II.
(Segaar, [138]note 3, p. 594.)
Charles Segaar, S.T.D., born in 1724, was Greek professor at Utrecht, from 1766 to 1803, after filling several important and laborious positions as a pastor and preacher. He died Dec. 22, 1803. He has left a great reputation as "the most theological of philologists, and the most philological of theologians." Had he gone over the entire text of Clement, and edited all his works, with the care and ability displayed in his critical edition of the Tis ho sozomenos plousios, the world would have been greatly enriched by his influence on the cultivation of patristic literature. In his eloquent preface to this tract, he bewails the neglect into which that fundamental department of Christian learning had fallen; praising the labours of Anglican scholars, who, in the former century, had devoted themselves to the production of valuable editions of the Fathers. He speaks of himself as from early years inflamed with a singular love of such studies and especially of the Greek Fathers, and adds an expression of the extreme gratification with which he had read and pondered the Quis dives Salvandus, among the admirable works of Clement of Alexandria. He corrects Ghisler's error in crediting it to Origen (edition of 1623), and reminds us that there is but a single ms. from which it is derived, viz., that of the Vatican.
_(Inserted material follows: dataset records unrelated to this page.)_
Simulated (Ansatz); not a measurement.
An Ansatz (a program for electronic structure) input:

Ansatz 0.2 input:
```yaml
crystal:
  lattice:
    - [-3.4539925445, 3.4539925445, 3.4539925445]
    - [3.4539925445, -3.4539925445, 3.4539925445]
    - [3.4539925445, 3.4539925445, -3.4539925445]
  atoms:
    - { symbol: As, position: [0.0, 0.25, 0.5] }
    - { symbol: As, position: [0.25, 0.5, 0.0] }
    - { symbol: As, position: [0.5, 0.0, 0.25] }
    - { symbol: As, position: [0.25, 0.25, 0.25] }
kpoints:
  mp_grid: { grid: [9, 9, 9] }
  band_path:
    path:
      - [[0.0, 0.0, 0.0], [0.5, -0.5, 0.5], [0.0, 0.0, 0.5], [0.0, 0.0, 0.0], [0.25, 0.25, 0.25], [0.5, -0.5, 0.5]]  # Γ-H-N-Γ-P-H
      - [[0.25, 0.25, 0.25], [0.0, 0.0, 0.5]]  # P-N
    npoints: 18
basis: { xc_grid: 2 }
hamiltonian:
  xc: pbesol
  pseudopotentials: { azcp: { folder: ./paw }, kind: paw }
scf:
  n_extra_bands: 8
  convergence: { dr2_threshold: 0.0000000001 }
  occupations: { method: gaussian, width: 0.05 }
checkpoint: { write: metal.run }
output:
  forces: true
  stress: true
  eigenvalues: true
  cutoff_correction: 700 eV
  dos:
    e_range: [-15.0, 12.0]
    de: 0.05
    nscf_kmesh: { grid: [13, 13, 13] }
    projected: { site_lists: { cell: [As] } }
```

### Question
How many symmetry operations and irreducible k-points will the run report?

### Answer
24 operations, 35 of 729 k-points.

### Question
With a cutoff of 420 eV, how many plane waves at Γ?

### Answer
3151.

Apart from the value of Segaar's annotations, his work is very useful to Greek scholars, for its varied erudition, much wealth of his learning being expended upon single words and their idiomatic uses. The sort of work devoted to this tract is precisely what I covet for my countrymen; and I look forward with hope to the day as not remote, when from regions now unnamed, in this vast domain of our republican America, critical editions of all of the Ante-Nicene Fathers shall be given to the republic of letters, with a beauty of typography hitherto unknown. The valuable Patrologia of Migne might well be made the base of a Phoenix-like edition of the same series. It was only fit for such a base; for its print and paper are disgraceful, and the inaccuracy and carelessness of its references and editorial work are only pardonable when one reflects on the small cost at which it was afforded. The plates have perished in flames; but the restoration of the whole work is worthy of the ambition of American scholars, and of the patronage of wealth now sordid but capable of being ennobled by being made useful to mankind.